Monday, May 3, 2010

STANDING NEXT TO ONE ANOTHER YET REMAINING APART

A friend wrote that he was re-organizing his library and put Where We Stand, an Assemblies of God's textbook on doctrine, next to Paulo Freire's Pedagogy of the Oppressed. He figured I would enjoy the humor in that shelving juxtaposition.

I responded:
Nice juxtaposition! I am mostly familiar with Freire through my study of August Boal (THEATRE OF THE OPPRESSED) - Paulo Freire was a major influence on Boal’s teachings.

It is interesting to note that the A/G and Freire worked with very similar populations of people. The main difference was the perception of oppression. The A/G insisted and insists still that the major source of oppression was/is neither political nor educational but spiritual. I happen to agree and thus continue to prefer the A/G over other more politically-oriented institutions.

Why I like Boal's THEATRE OF THE OPPRESSED is the practical approach to working with oppressed populations. I can apply my theological theory of theatre using his program of workshops and interactive performance. It is challenging not because of Marxist theory behind Boal's theatre but the "Marxists" who put Boal's program into practice - in working with these practitioners I have to call on God's grace to help me not be the one who brings too much friction into our working relationship. I have come to appreciate what they can teach me and hope that they have learned something reflecting God's grace from me.

My friend commented:
While I agree with elements of Freire's "praxis," I don't necessarily agree with his world-view. I found his concept of teacher as facilitator and fellow student quite profound. The symbiotic relationship of student and teacher as co-learner and co-educator is, in my opinion, a better philosophy of education than the teacher as expert.

I responded:
I, too, find the cooperative nature of teaching and learning to be profound. Willi Marxen, commenting on Philippians 3:17 [in which is found Paul's Greek coinage summimetai from which I coined symmimesis to describe my theology of theatre],considers mimetes as "one who shapes further" and reasons the "only people who have been shaped themselves and pass on their received shape through their own acts of shaping are mimetai." This idea is behind my concept of symmimesis, performance in the company of one another whereby one's performance shapes the persona of the other while becoming shaped personally by the other's performance, the whole peformance being done before an audience of One who shapes all things according to His own will.

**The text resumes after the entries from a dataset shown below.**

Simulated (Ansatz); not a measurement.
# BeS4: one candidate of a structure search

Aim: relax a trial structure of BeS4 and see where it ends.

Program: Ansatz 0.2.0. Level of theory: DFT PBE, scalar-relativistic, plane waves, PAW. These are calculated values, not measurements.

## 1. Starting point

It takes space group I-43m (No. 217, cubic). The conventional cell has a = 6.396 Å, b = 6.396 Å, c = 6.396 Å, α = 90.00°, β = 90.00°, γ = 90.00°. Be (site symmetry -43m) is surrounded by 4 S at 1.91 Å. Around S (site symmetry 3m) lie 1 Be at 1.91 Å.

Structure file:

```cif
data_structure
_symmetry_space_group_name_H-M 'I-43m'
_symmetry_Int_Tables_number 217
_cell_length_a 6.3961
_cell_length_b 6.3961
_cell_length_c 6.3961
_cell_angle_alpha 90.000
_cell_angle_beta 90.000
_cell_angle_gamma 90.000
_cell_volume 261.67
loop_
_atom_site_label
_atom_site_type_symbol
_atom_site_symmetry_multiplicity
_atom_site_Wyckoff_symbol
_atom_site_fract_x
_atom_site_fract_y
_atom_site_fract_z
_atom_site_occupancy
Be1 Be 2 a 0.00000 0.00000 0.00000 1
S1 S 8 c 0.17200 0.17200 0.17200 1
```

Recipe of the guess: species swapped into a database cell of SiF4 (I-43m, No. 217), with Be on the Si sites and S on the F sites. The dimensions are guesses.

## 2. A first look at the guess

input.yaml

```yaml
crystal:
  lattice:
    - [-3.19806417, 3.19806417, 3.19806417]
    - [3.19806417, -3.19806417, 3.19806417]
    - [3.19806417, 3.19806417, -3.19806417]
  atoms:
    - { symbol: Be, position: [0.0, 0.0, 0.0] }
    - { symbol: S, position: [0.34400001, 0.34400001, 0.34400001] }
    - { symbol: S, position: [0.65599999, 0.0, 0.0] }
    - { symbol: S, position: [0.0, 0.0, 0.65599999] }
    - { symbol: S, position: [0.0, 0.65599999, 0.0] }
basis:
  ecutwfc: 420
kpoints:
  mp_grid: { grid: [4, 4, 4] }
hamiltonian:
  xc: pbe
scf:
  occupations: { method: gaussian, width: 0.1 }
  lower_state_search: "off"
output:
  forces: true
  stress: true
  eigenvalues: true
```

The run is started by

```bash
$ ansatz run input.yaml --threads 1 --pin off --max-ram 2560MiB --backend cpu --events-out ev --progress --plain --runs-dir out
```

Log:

Perhaps this is the difference between a mimete and a hypocrite. Both Greek words could refer to an actor but the latter word came to be associated with deception, action which concealed rather than revealed character. Might one's willingness to be shaped by another matter in how one acts in the presence of another? The less I am willing to be open to you knowing/forming/reforming who I am, the more I will tend towards hypocrisy. Teachers unwilling to learn from students or stubborn in refusing to step aside while another teaches may well be the worse for it.